That Which Makes Me Want to SCREAM
There are things I cannot stand in this world. People and situations that drive me right up the wall and I will never, ever be able to just handle it without being affected. I don’t go ballistic, per se. But I do have to talk my way through the entire process of dealing. Today, I give you an abridged list of the people and things that fucking make me crazy. In no particular order…
1) The High Maintenance Person Who Will “Innocently” Push Your Buttons But Will Flip Out If You Call Them On It
This list might not be in any particular order, but this is definitely Numero Uno. We all know this person. This is the person that will have a million qualifications for where you can go to eat, sees that it’s driving everyone insane, and doesn’t care. But saying to him/her “what is the big deal” will immediately send them off…and you’re the bad guy. This is the person who at every family get together winds up getting in to it with someone, but yet it’s never their fault. They say “I was just…” all the time. They make you all walk on eggshells and cater to them or else. Think Janice on the Sopranos and you’re in the right ballpark. Think my sister at Christmas and you’re batting at homeplate.
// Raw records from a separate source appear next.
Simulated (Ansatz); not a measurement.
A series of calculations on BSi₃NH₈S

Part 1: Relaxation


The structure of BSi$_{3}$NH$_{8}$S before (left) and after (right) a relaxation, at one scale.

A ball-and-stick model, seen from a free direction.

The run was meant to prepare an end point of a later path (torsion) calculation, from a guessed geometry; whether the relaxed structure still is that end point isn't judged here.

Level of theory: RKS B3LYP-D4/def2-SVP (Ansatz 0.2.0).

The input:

The Worst Part: You can either deal with it and keep your mouth shut or confront it and watch it get blown up in to a whole new level that sucks the life out of everyone. These people have zero fear of escalation.
2) Woe Is Me I’m So Sad And Did I Mention How Sad I Am?
Ugh. Yes, I get it. You aren’t that good at life. It’s harder for you than it’s ever been for anyone else. The Rapture could be erupting around you with an all inclusive “even the Mormons are going to heaven” edict and you’d say “But I forgot my sweater”. No matter what, it’s about you and your sorrow and your heavy burden.
I will load the gun….
The Worst Part: I don’t own a gun. No, I kid. Actually the worst part is that by dealing with it at all, you have just guaranteed yourself a night of misery. There’s no getting around or over it. They are gonna whine and you are gonna listen.
3) Dusty Dinkleman
I don’t know how I got sucked in to watching this movie recently, but I did. It’s awful, save for 2 things; Ryan Reynolds little brother, and Dusty Dinkleman. Dusty, as played by Chris Klein, is the nicest, most sincere truly in touch with his feminine side acoustic guitar playing man alive…except he’s not. When he sings “When Jamie Smiles” to woo Ryan Reynolds girl, you think “God DAMN this guy is like Air Supply in a can”…and then when you hear him sing “When Janice Smiles” you realize he’s a scumbag who does and says whatever he has to to come across as a low risk “Beta Man” when really, he’s the worst wolf in sheep’s clothing ever.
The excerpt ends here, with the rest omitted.